Your Body Type Can Determine the Thickness
Most standard yoga mats come in one-eighth-inch thickness which offers the perfect combination of portability and thickness. A mat one-eighth inch thick will provide enough cushioning for your knees but still be light and thin enough to carry to the studio and back home again daily. For those who intend to travel a lot there are thinner and lighter mats available.
A travel yoga mat tends to be one-sixteenth inch thick and are easier to stow in a bag and much lighter to carry. You’ll often see people practicing yoga on the beach when abroad using a travel mat. As well as being more portable, a thinner mat will enable you to get a better feel of the floor. If you prefer the natural feel of the floor but just want a little added protection for your joints, a travel yoga mat could be the ideal choice.

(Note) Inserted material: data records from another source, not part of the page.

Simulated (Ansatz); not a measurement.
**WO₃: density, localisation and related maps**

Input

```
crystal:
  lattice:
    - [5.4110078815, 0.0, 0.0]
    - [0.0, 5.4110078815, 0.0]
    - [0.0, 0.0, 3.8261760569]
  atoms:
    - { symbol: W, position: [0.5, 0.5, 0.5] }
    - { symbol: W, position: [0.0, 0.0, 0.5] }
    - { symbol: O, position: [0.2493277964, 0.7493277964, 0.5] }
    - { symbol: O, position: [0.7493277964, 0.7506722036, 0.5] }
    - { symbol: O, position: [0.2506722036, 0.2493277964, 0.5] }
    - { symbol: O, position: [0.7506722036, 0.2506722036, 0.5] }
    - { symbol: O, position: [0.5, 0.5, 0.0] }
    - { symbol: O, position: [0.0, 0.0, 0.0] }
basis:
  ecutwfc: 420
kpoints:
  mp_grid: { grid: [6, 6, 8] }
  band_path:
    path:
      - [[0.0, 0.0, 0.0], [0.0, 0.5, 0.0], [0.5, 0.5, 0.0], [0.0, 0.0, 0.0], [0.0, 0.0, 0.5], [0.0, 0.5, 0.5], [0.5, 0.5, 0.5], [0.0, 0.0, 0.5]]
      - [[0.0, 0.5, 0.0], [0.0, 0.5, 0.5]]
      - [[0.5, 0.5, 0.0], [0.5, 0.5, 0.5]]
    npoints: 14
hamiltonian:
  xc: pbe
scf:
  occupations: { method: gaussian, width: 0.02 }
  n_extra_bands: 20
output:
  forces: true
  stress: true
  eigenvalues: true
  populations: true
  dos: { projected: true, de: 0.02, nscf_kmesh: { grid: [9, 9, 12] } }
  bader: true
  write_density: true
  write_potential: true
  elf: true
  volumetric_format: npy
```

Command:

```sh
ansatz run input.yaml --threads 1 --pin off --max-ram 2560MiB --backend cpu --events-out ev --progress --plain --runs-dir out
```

At the other end of the scale thicker padded mats are available which are one-quarter inch thick and ideal for those with a more petite or slim figure, lacking natural cushioning in their bodies. People with sore joints may also benefit from the extra padding of a thicker mat but many instructors will warn people if your mat is too thick it can be difficult to maintain your balance and poses especially with the flowing movements of hatha yoga like sun salutations asanas. Also, the added weight of the mat can make it less portable and much tougher to squeeze into a standard yoga bag. The following Youtube video looks at the different thicknesses of yoga mats:
Height Matters When Choosing Your Mat
A standard yoga mat is usually about 68 inches long which should be okay for your average yogi with a height of 5 foot 6 inches or less. If you’re taller you can simply ask for a super stretched yoga mat or many come with the option of 72, 74 or even 84 inches length. A good test to check you have the right length is to perform a downward-facing dog pose on a standard mat and if your feet and hands are securely on the mat then the length is okay.
What Type of Yoga Do You Intend to Practice?
If you’re one of those 80 million starting out on your yoga journey then you may want to consider buying a cheaper mat just in case you decide yoga isn’t for you. Going for a basic mat to start off with can stop you from feeling too guilty if you decide to abandon your yoga practice but can also help you to choose a mat more suited to your needs if you continue. Different types of yoga require different things from a mat so until you find your groove a basic mat will be sufficient, and you can upgrade later.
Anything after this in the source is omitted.